Sports fans, beware! You may love this game, but someone out there will be more than happy to steal your lunch money for showing the love
Brian sends in a letter about how a little sleuthing saved him from getting scammed for Dallas Mavericks NBA Finals tickets.
His note reminds us that if it sounds too good to be true, it probably is.
Also, that Google and WHOIS are the cat’s tits. For those of you who don’t know, doing a WHOIS search can show you who a domain is registered to (as long as its not privately registered). By entering in the registrant’s info into Google, you might catch a glimpse if they’re illegitimate or not.
But enough HOWTO talk, let’s hear about Brian foiling the scammer, after the jump…
Mr. Brian writes:
- “I’m a huge Dallas Mavericks fan. With the NBA Finals coming to town this week, I’d pay almost anything for tickets. However, I’m also spoiled as I have regular access to really good seats during the regular season. So basically if my only option is to sit in the upper, upper deck I’d rather stay home and watch the game in 50″ of HD glory.

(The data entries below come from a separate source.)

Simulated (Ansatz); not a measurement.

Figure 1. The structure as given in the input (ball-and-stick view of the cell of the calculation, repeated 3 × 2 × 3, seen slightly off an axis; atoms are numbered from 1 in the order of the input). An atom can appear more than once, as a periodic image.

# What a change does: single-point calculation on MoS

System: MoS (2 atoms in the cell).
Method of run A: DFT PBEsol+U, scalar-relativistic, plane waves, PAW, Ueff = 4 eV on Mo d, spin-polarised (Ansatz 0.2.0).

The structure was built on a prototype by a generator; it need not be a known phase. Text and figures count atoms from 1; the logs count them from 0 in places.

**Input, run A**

So off to Craigslist I go in search of tickets at non-scalper prices. I find the following listing:
4 Mavericks vs. Heat Tickets, NBA Finals Game 1 – $1000
Reply to: email@example.com
Date: 2006-06-05, 8:53AM CDT
I need to sell right away 4 tickets to the Mavs vs Heat game 1 of the NBA Finals on June 8 at the American Airlines Center. The tickets are in section 105, row D, on the free throw line and I am selling for 250$ each for a total of 1000$.
Great seats at a great price (too good to be true actually, since regular season tickets for those seats run just over $200 a pop). I e-mail the contact…tickets are still available…score! I decide to check out the site for the shipping company the “seller” wants to use since I’m unfamiliar with them. Apparently TNT is sort of the FedEx of the UK…looks good, but something’s not quite right about the site (one being that the URL is not UK-based).
A quick whois search shows the domain is registered to an individual in Maryland with an e-mail address similar, but slightly different from, the Yahoo address I received a response from. A Google search turns up a message board posting from a guy who’d been scammed (almost) for concert tickets by the same people. They weren’t even clever enough to change their pitch…same story about how they bought the tickets for a US-based client in anticipation of closing a deal that never came to fruition. For that story check out http://www.mp3car.com/vbulletin/showthread.php?t=76421 . It’s worth a quick read.
[ed. He's right, it is. One person played along and gave the scammer the scammer's fake address he had used in the registration info. After the fraudster discovered it, he wrote, "Now I realized what you have done... You wasted my time...Thanks for nothing... Can't a guy make a living here without everyone being a critic????]
So, sports fans, beware! You may love this game, but someone out there will be more than happy to steal your lunch money for showing the love.”